Bacta has stepped up its campaign to secure further support measures for the amusements industry, calling on the government to reduce MGD for a temporary period.
John White told Coinslot this week that a clear message has been delivered to government. “We need MGD cut to 5 percent,” he noted. “As a system, MGD is focused and collection is relatively straightforward. But the downside for operators is restrictive. If you are not paying VAT you can’t claim it back. And that makes every cost 20 percent higher.”
The MGD call is, White assures, a temporary contingency. “We have said all along that we need help to get us through to next season. Then we should be able to stand on our own two feet.”

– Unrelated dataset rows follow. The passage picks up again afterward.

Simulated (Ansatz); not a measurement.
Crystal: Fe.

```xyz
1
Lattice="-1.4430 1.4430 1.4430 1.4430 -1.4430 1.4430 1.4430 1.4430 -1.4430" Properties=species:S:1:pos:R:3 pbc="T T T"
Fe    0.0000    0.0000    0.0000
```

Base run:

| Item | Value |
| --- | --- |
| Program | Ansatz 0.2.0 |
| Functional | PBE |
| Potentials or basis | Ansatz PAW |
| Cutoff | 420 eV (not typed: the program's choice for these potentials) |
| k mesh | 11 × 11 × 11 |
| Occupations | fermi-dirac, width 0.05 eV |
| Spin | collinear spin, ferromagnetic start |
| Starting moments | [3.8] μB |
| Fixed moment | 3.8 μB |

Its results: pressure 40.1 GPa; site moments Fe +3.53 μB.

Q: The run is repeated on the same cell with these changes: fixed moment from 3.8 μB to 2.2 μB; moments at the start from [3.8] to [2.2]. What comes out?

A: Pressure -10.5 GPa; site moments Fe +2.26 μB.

While a temporary cut is one that will play more favourably with the Treasury, the procedures do provide a somewhat convenient inconvenient barrier for the chancellor. “It would require a legislative change,” conceded White. But not an insurmountable one he noted: “That’s a well worn path for fiscal changes. It would most likely be part of a budget statement.”
MGD is not the only amendment the industry is calling for as White advised: “It’s not just about MGD. The Chancellor’s VAT cut should apply to all tourism businesses including arcades.”
White has been clear in voicing his disappointment that coastal arcades were not included in proposals to slash VAT on tourism businesses, as unveiled by chancellor Rishi Sunak last Wednesday. The Bacta chief went so far as to say that Sunak’s tax break was “far more circumscribed than the chancellor led us to believe,” in so much as that it only applied to accommodation and the entry price to attractions.
White wants that loophole resolved. “We’re part of the tourism Industry. It would be a targeted boost to a sector that really needs it. And the reason we need both the VAT and the MGD cuts is that some machines pay VAT and some MGD.”